Furthermore, while the Supreme Court in Behrens "acknowledged," Defendants Reconsideration Brief at 25 n.*, that the district "court denied [a] summary judgment motion, without prejudice, on the ground that it was premature given the lack of discovery," Behrens, 116 S. Ct. at 837, by no means did the Supreme Court endorse this procedure. Indeed, as I noted in Rouse III, the Supreme Court has held that "until the threshold immunity question is resolved, discovery should not be allowed." Siegert, 500 U.S. 226 at 232-33, 114 L. Ed. 2d 277, 111 S. Ct. 1789; see also Harlow, 457 U.S. at 818 ("If the law at that time was not clearly established, an official could not reasonably be expected to anticipate subsequent legal developments, nor could he fairly be said to 'know' that the law forbade conduct not previously identified as unlawful. Until this threshold immunity question is resolved, discovery should not be allowed."); Rouse III, 1997 WL 757548, *12; X-Men Sec., Inc. v. Pataki, 983 F. Supp. 101, 1997 U.S. Dist. LEXIS 17077, *7, 1997 WL 675252, *19 (E.D.N.Y. 1997) (discussing nature of "threshold immunity question").

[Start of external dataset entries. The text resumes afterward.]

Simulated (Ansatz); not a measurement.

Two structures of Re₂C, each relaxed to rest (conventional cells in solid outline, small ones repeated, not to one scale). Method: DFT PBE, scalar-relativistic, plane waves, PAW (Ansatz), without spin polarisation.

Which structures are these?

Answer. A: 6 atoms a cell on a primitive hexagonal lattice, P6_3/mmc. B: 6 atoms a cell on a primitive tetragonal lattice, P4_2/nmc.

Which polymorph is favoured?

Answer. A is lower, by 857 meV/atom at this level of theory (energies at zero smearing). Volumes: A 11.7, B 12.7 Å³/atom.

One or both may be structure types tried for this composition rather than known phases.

Also, a "motion in lieu of an answer," Defendants' Reconsideration Brief at 25 n.*, presumably a motion to dismiss for failure to state a claim, is not the only procedural mechanism by which Defendants could have asserted their qualified immunity defense before discovery; a motion for summary judgment can be made by a defending party "at any time," Fed. R. Civ. P. 56(b), including before discovery, subject, of course, to the non-moving party's filing of affidavits pursuant to Rule 56(f). Thus, while the Court finds Defendants' explanation of their litigation strategy incredible, these considerations do not compel a finding that the qualified immunity defense has been waived. Therefore, Defendants have not waived the defense of qualified immunity and, to this extent, Plaintiffs' motion for reargument is denied.
For the reasons set forth above, Defendants' motion for reconsideration will be denied. Plaintiffs' motion for reconsideration will be granted in part, and Defendants' motion for summary judgment as to Plaintiffs' claim under the ADA will be denied. Plaintiffs' motion for certification of Defendants' appeal as frivolous will be denied. Finally, the Court cannot find that the defense of qualified immunity has been waived and, to this extent, Plaintiffs' motion for reargument is denied.
Dated: February 9, 1998
STEPHEN M. ORLOFSKY
United States District Judge
This matter having come before the Court on the motion of Defendants, William Plantier, William H. Fauver, Dr. Robert Cardinale, Dr. Narsimha Reddy, and Elaine Allen, R.N., for reargument, Peter Verniero, Esq., Attorney General of New Jersey, Jeffrey J. Miller, Esq., Assistant Attorney General, E. Jayroe Wurst, Esq., Deputy Attorney General, William P. Flahive, Esq., Deputy Attorney General, appearing on behalf of Defendants, William Plantier, William H. Fauver, Dr. Robert Cardinale, Dr. Narsimha Reddy, and Elaine Allen, R.N., and Lawrence S. Lustberg, Esq., Mark A. Berman, Esq., Gibbons, Del Deo, Dolan, Griffinger & Vecchione, P.C., appearing on behalf of Plaintiffs, Darryl Rouse, Charles Brooks, Stephen Jankowski, Julio Baez, and Robert Kammerer; and
The Court having considered the submissions of the parties; and
For the reasons set forth in an OPINION filed concurrently with this ORDER,
IT IS HEREBY ORDERED on this 9th day of February, 1998, that Defendants' motion for reargument is DENIED; and
IT IS FURTHER ORDERED that Plaintiffs' motion for reargument is GRANTED with respect to Plaintiffs' claims for injunctive relief under the Eighth Amendment, and is DENIED in all other respects; and
IT IS FURTHER ORDERED that Defendants' motion for summary judgment as to liability under the Americans with Disabilities Act is DENIED as to all Defendants; and
IT IS FURTHER ORDERED that Plaintiffs' motion for certification of Defendants' appeal as frivolous is DENIED.